City of Men (2007)
9/10
A tender and deeply affecting story
3 March 2008
It has been estimated that 19 percent of the population of Rio de Janeiro live in favelas, shanties crowded onto hillsides not far from luxurious apartments and world famous beach resorts. Notorious breeding grounds for poverty, drug addiction, and gang warfare, the favelas with their picturesque street names such as Dead End Hill, have been the subject of critically acclaimed films such as Hector Babenco's Pixote and Fernando Meirelles' City of God. Based on a long running television series that ran on Brazilian TV Globo for four years and was watched by 35 million viewers, Paolo Morelli's City of Men is a follow-up to the more flashy Meirelles film. While it lacks the earlier work's kinetic energy, it is more emotionally satisfying and has characters that we care about.

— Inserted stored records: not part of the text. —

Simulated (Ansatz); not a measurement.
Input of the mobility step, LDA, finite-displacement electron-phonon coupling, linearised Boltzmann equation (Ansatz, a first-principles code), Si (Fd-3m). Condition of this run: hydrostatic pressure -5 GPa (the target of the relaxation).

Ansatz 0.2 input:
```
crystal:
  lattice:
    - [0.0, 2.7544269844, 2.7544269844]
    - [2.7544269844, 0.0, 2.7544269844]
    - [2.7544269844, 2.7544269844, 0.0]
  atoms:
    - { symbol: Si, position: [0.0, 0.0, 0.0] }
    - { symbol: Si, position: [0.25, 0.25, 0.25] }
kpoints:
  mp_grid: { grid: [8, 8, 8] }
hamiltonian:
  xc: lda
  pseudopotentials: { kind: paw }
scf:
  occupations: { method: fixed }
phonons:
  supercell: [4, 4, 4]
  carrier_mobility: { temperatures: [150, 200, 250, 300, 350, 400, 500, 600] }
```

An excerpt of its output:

The film focuses on two friends, both turning 18 and without fathers. The two boys, Acerola and Laranjinha, (given Americanized names Ace and Wallace in the subtitles) have unresolved father issues. Wallace is trying to locate the father he never knew and Ace wants to find out how and why his father was killed. Actors Douglas Silva and Darlan Cunha both appeared in the TV series and footage from the TV series is used for flashbacks in the film, shown in a faded color palette. Both are natural actors who do a remarkable job. Ace, though only 18, lives with his wife Cris (Camilla Monteiro) in one of the shanties and is the father of a young boy named Clayton (Vinicius Oliveira). Ace is immature enough to leave Clayton alone on the beach in an early sequence but must grow up quickly and assume complete responsibility for Clayton's care when Cris takes a job in Sao Paolo.

Shot by cinematographer Adriano Goldman who provides sweeping panoramas of the hills, mountains, and beaches, the film begins on the top of Dead End Hill on a day so brutally hot I could feel the sweat gathering on my forehead. Gang members with handguns and automatic weapons led by Midnight (Jonathan Haagensen) decide to head down to the ocean, establishing a perimeter of guards who tell the cops that they are on route. The emotional center of the film is the relationship between Wallace and his newly discovered father Heraldo played with strength and dignity by Rodrigo Dos Santos. Heraldo is out on parole after having served fifteen years of a twenty year sentence for robbery and murder. The circumstances of the murder that he committed becomes a central issue in the relationship between Ace and Wallace and secrets about both of their fathers' pasts threaten their friendship and lead to their involvement on different sides of a new eruption of gang violence.

Somewhat melodramatic but never manipulative or false, City of Men transcends the familiar format of hand-held camera hyperactivity and gangster clichés to become a tender and deeply affecting story about abandoned children and how the cycle is repeated from one generation to the next. While the film explodes into warfare between rival gangs led by Midnight and Fasto (Eduardo BR), it is devoid of typical heavily stylized and frenetic violence. Ace and Wallace are characters we get to know and identify with. We want them to defy the odds and survive until adulthood though the tragic history of life in the Rio slums is never far from our mind.